Welcome to AFL New Zealand Youth Strength and Conditioning Programme.

It is exciting to have you on board as we begin our journey in the long-term development of future AFL players in New Zealand. Our aim is to support the needs and ambitions of young athletes by providing a weekly program that will support athletic development and injury prevention.

Youth Athletes

“You cannot train young athletes like adults.” This quote echoes across the world in sport science circles and is really important in ensuring proper physical development and not burning young athletes out. A pre-teen or a teenager has a different body to adults in its size, its strength and its changes due to growth. Add on top of that the social, emotional and mental changes that are occurring and we have to be very careful and strict in our development of young athletes.

Therefore, we have created AFLNZ Youth Strength and Conditioning programme. Below you will find research, explanations and advice on how to implement, work through and adjust to your needs the AFLNZ Youth Strength and Conditioning Programme.

What is physically required?

AFL is a very physically demanding game with players at the elite level covering approximately 15000m per game. Not only is this a large distance to cover in the time given but this is done with constant changing between speeds. Add in the key components of remaining agile, balanced and strong whilst challenging for possession, the development of muscular fitness and effective movement patterns serve as the foundation for achieving optimal and sustainable performance.

Why now?

During this age group athletes experience the greatest opportunity for growth. Termed as Peak Height Velocity (PHV), bones grow rapidly and can place increased stress on surrounding muscles and joints. This can make the athletes vulnerable to injury so it is vital to focus on exercises that emphasis flexibility, posture and exercise technique. Attaining a holistic approach to sport by embracing its multi-dimensional nature will reduce overloading, dropout and unrealised potential for young athletes.

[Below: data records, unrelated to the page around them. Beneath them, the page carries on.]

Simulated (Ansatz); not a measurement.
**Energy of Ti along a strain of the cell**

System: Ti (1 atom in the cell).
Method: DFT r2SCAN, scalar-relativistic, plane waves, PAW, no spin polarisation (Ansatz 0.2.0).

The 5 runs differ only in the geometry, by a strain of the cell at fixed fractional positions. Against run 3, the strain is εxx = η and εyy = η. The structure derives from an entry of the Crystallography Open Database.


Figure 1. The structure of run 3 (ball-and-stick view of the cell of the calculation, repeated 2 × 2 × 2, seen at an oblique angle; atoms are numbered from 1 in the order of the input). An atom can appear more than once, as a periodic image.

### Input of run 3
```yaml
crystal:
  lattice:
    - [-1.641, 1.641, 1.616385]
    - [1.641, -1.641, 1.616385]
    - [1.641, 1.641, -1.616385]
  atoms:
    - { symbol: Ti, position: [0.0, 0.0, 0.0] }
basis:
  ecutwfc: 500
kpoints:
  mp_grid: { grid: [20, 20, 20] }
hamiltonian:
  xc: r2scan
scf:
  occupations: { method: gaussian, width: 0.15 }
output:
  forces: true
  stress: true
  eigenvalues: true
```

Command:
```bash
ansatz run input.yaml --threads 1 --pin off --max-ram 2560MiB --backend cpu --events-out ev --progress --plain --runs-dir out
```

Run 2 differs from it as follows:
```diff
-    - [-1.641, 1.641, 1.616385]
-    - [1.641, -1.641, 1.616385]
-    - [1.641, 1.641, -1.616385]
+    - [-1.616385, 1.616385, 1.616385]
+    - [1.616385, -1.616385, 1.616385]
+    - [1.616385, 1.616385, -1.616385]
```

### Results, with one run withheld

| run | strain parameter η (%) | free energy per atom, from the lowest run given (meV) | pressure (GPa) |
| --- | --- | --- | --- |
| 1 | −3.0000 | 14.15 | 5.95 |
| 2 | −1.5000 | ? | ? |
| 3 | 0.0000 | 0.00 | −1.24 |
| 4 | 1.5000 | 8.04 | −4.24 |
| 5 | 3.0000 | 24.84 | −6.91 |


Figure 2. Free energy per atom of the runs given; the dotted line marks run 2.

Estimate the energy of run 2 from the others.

How can we help?                       

Each week the AFLNZ Youth Boys and AFLNZ Youth Girls will directed to a weekly programme with conditioning sessions they can run during the week. Below is advice around overloading, injury prevention and progression. Prior to commencing the programme please take the time to understand these concepts if you have any questions please discuss with your AFL New Zealand who will be able to provide further detail and explanation regarding the programme.

To ensure programme is conducted with good technique and form we have provided images and directions to all exercises and strength and conditioning terminology explained.


The principle of overloading applies that your body needs to be placed under increased stress in order for physical adaptions to occur. This refers to the strain your muscles are placed under when being physically active, specifically, resistance training. This can also include aerobic, fartlek and interval training. If you place your body under too much stress then your chances of injury are greater.

We have therefore added areas of adaptability to our programme to ensure you continue to improve as players and get to enjoy the best part of sport, playing!

With summer seasons starting the majority of you will be doing multiple sports and have a lot of trainings per week. If you are only doing AFL Trainings then complete each session, Aerobic, Speed and Interval once a week with a 1-day break in between. If you are training for another sport then complete Speed session once a week and Interval training once a week. Skipping out the Aerobic session which should be developed with your team training session. Be smart don’t over train.

According to research it has been suggested to be playing 1-2 sports at this age group can be beneficial in helping to develop your skill sets and movement patterns i.e. agility, sprinting and jumping, which can easily be transferred between different codes.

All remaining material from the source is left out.